I have the following problem at hand (HW problem so please don't give me full solutions). We have a set $N$ with $n$ elements and $M=\{M_1,M_2,\dots,M_n\}$ such that each two intersect at at most one element. I am asked to ddetermine weather $\sum(|M_i|)= O(n^{4/3})$. My claim is that it is and I show it in the following way:
Place the points of $N$ in plane in such a way that points of $M_i$ are colinear, then construct a set of $n$ lines $L=\{l_1,\dots,l_n\}$ where $l_i$ correspond to $M_i$. Then $\sum(|M_i|)$ is exactly the number of incidences between $L$ and $N$ so by Szemeredi-Trotter we're done.
Is this the correct approach or do I need to change something?
My previous version of this answer consisted of hints that were misleading.

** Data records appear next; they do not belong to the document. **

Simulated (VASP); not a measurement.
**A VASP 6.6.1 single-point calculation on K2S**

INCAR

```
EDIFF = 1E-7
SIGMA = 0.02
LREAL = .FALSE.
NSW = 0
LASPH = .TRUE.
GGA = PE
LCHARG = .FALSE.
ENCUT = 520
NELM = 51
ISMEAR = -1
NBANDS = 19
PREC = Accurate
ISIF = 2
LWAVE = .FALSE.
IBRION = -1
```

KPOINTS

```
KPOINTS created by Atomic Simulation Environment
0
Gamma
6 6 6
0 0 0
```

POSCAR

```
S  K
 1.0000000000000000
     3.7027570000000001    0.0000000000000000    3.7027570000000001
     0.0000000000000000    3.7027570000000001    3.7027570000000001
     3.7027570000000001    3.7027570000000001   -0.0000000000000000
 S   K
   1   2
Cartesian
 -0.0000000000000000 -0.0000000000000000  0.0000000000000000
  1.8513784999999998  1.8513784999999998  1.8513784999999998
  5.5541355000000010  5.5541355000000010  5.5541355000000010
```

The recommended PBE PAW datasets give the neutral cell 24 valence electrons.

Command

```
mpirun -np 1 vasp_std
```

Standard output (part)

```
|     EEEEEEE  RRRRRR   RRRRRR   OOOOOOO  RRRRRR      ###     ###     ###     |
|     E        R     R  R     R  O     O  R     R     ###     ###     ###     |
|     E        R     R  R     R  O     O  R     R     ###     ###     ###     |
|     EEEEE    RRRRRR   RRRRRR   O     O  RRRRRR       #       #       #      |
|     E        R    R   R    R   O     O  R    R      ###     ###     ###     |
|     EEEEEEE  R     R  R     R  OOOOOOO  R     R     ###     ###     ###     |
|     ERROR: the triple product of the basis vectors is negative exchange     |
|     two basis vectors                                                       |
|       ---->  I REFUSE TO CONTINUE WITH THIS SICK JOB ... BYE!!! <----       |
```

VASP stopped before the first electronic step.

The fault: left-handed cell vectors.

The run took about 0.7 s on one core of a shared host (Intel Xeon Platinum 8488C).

You cannot prove that $\sum_i |M_i|$ is $O(n^{4/3})$. In the case where there exists a projective plane with $n$ points, and we let $M_i$ be the set of points on the $i^\text{th}$ line, then you would have $\sum_i |M_i|\in \Theta(n^{3/2})$. Precisely, when $n=q^2+q+1$ for some prime power $q$, then a projective plane exists, where each $|M_i|=q+1$, and each point is contained in $q+1$ lines/sets.
Regarding your attempted proof, this must mean that it is not always possible to realize the given list of sets as an incidence system of points and lines in the plane.